Florida Primary Heating Up
January 5th, 2012 by Mike VasilindaThe second guessing over Florida’s move to an early primary is over. Republican leaders are patting themselves on the back for making the state relevant in choosing their Presidential nominee, and Florida GOP voters are already lining up to make their votes count.
More than 4 hundred thousand GOP voters have already requested absentee ballots.
Television ads are starting to hit Florida airwaves,
And mailboxes will soon be filling up with postcards from candidates, Florida’s move to an early primary date is making the state a player says FSU political scientist Bob Jackson.
“You know, I think Florida is really, if not proving, demonstrating that this early move enabled it to have that influence,” says Jackson.
The state is paying a price…losing half of it’s delegates…maybe. The National party is already going easy on state Republicans.
The national party had a chance to get tough with Florida Republicans by enforcing a rule that would have given proportional delegates to each of the candidates, but it didn’t, and that only makes Florida’s primary that much more important.

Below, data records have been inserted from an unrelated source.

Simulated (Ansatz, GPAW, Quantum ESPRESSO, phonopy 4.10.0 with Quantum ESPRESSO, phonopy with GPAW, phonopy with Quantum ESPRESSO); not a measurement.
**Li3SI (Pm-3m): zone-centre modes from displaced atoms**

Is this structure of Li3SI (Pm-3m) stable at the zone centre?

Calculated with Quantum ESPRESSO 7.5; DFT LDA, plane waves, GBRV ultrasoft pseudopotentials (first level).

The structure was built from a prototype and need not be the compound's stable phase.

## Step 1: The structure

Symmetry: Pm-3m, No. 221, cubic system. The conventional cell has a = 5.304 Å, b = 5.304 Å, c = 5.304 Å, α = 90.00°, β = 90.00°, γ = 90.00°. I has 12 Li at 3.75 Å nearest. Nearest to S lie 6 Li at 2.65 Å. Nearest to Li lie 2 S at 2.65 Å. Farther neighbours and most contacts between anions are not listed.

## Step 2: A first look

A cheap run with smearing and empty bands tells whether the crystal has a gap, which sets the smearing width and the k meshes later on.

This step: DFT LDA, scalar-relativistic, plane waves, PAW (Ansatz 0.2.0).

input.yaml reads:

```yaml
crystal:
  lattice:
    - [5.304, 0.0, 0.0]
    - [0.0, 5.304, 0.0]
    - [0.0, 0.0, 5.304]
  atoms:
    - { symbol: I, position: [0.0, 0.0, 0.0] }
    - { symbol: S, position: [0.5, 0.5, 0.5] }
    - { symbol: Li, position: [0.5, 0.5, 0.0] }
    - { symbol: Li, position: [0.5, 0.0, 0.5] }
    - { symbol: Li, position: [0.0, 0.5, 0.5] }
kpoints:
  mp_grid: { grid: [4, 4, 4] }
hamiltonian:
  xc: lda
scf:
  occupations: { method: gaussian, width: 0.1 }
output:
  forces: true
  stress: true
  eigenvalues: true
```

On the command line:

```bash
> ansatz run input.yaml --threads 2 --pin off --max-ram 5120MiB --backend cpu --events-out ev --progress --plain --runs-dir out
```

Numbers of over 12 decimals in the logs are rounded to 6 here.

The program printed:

Republican Party of Florida Spokesman Brian Hughes says the early date is giving Florida voters the attention they deserve. “Campaigns have to come here and prove that they are viable. They have to prove they have organization, and resources to run a big large scale campaign. And that’s what its going to take to beat Barack Obama, so its a good testing ground for these candidates” says Hughes.
Florida will be the first big state to vote…the question is whether it will do for one candidate what it did four years ago…propel them to the nomination.
The number of absentee ballots requested by Florida Republicans is more than three times the number of people who participated in the Iowa Caucuses, and it is about twice the number expected to cast a ballot in New Hampshire.